Design Decisions
NumPy vs PyTorch Tensors
PyMomentum mixes NumPy arrays and PyTorch tensors throughout the codebase. This explains the reasoning and current status.
Why the Mixed Approach?
Old Reason (Historical):
- Auto-conversion from Eigen types to NumPy arrays works natively in pybind11
- Can use Python buffer interface to wrap data without copies
- PyTorch tensors are "more painful to work with" in pybind11
- Used PyTorch only where differentiability was needed
Internal Convention:
- PyTorch tensor = differentiable operation
- NumPy array = non-differentiable operation
New Reason (Current): The dependence on aten makes building Python code that uses torch.Tensor somewhat challenging compared to code that uses the basic buffer interface:
- Blocking pymomentum usage in downstream projects
- Preventing demonstration projects
- Causing various compatibility problems
Current State
The codebase is mixed which can be confusing because we're between approaches. Discussions are happening around:
- Stripping all PyTorch from
pymomentum.geometry
- Isolating differentiability (and hence PyTorch dependencies) in specific libraries, such as
diff_solver
- Using
GPU_character
for ML workloads instead
Examples:
solver2
uses NumPy arrays (not differentiable, PyTorch-independent)- Batching support being removed from non-ML contexts (like rendering)

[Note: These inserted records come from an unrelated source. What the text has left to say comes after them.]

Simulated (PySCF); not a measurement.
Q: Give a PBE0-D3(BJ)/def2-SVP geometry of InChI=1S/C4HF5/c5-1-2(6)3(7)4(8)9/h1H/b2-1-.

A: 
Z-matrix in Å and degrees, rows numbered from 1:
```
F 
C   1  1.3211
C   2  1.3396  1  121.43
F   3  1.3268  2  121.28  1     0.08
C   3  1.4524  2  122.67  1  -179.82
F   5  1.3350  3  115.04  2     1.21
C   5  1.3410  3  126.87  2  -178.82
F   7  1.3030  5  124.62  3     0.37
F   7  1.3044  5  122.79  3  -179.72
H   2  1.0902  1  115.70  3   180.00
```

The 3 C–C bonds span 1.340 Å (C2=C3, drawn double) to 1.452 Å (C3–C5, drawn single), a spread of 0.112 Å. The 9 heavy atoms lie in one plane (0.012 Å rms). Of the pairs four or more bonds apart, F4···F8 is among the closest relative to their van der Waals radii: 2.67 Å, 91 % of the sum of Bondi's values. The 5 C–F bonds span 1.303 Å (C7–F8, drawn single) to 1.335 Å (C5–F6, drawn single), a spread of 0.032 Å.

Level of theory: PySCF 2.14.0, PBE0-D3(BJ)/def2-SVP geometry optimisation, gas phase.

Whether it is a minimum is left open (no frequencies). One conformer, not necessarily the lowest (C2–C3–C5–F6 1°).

- Rendering code will strip batch support for open sourcing
PyTorch advantages being lost:
- Extra tensor manipulation functionality
- Batching/unbatching support
- But interfaces become more confusing for non-ML use
Future Directions
Potential approach: If you need batching + differentiability + GPU support, use GPU_character
instead of pymomentum. This would let us:
- Strip enormous amounts of code from pymomentum
- Fix build system issues
- Simplify interfaces
(Obviously could only happen after open sourcing GPU_character
)
Current recommendation: Accept manual conversions between NumPy/PyTorch until the architecture stabilizes.